In addition to Heiko’s answer and just for convenience (Windows only):

Create a file pax.bat (or pax.cmd or what ever you prefer instead of pax) under the bin subfolder of your local texmf tree. Under MiKTeX you perhaps first need to create one: Create a local texmf tree in MiKTeX.

Now the preferred variant: Executing the perl file (an installation of a Perl distribution is necessary):

Edit pax.bat, adjust paths to your settings

@echo off
SETLOCAL

set CLASSPATH=C:\PDFBox\lib\PDFBox-0.7.3.jar;%CLASSPATH%

perl C:\MiKTeX\scripts\pax\pdfannotextractor.pl %*

You could even leave out the set CLASSPATH line, if you’d create a path <localtexmf>\scripts\pax\lib, put PDFBox-0.7.3.jar in it and refresh the filename database (fndb).

Then on the Command Prompt you can call pax FileWithBookmarks.pdf or pax --debug FileWithBookmarks.pdf > paxdebug.log. This assumes, that there is no other pax.exe or similar on the system path, otherwise always make your call with pax.bat ....

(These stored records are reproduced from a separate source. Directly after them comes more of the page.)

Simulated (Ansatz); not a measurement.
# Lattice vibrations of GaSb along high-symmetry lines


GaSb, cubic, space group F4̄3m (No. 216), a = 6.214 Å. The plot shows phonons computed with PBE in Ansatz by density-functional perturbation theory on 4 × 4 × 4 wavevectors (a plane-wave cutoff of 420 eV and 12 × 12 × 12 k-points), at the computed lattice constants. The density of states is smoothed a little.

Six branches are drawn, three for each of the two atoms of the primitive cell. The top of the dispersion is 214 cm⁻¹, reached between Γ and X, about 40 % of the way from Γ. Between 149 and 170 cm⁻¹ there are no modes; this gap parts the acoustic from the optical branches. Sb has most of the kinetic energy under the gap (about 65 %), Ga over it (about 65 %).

Executing java directly is a bit more complicated:

Again edit pax.bat and adjust paths to your settings

@echo off
SETLOCAL

set CLASSPATH=C:\PDFBox\lib\PDFBox-0.7.3.jar;C:\MiKTeX\scripts\pax\pax.jar;%CLASSPATH%

java pax.PDFAnnotExtractor %*

Note that pax.jar was added to the classpath. I prefer to set the environment variable CLASSPATH, but the command line option -classpath, or short -cp, works as well, as shown by Heiko.